Not less, Not more. Exactly Once Large-Scale Stream Processing in Action.
Large-scale data stream processing has come a long way to where it is today. It combines all the essential requirements of modern data analytics: subsecond latency, high throughput and impressively, strong consistency. Apache Flink is a system that serves as a proof-of-concept of these characteristics and it is mainly well-known for its lightweight fault tolerance. Data engineers and analysts can now let the system handle Terabytes of computational state without worrying about failures that can potentially occur.
In this talk, I am going to explain all the fundamental challenges behind exactly-once processing guarantees in large-scale streaming in a simple and intuitive way. I will further guide you through the tricks and pitfalls that we faced in our effort to make state management easy to use, transparent and yet extraordinarily powerful. Finally, I will demonstrate how you can declare state and the in-flight protocol that is running underneath your processing pipeline to guarantee that your computation will always run consistently and uninterrupted, until infinity.

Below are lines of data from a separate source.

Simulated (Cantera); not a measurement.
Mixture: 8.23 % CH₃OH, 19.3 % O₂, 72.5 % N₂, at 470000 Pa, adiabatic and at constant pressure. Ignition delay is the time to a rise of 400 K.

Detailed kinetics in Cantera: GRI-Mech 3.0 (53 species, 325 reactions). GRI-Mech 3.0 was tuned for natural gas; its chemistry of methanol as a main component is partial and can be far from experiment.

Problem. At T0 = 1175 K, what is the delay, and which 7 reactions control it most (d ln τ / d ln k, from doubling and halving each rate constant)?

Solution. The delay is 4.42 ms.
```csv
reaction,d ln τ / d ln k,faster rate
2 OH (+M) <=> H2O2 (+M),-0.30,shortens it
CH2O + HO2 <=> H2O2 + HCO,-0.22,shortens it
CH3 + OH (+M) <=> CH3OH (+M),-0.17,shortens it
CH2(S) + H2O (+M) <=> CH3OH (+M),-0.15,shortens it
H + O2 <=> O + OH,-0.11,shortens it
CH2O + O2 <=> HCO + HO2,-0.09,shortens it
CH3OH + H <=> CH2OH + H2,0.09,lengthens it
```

In more detail I am going to demonstrate the basic and extended versions of ABS (Asynchronous Barrier Snapshotting) , our state-of-the-art decentralized, in-flight snapshotting algorithm tailored to the needs of a dataflow graph. ABS needs no global synchronisation and works purely in a decentralised manner. It is considered today as one of the most lightweight mechanisms for checkpointing application state and has been developed even further together with the rest of the Flink community with additional optimisations. In fact, other open source systems such as Apache Storm have also recently incorporated the same mechanism due to its simplicity and effectiveness. One of such optimisations that is currently being merged in the system, is the adaptation of the algorithm in graphs that contain cycles which I am also going to cover in this talk in more detail. Furthermore, I will also briefly explain our current efforts to incrementalize state snapshots to further balance the load trade-off of state checkpointing and recovery time.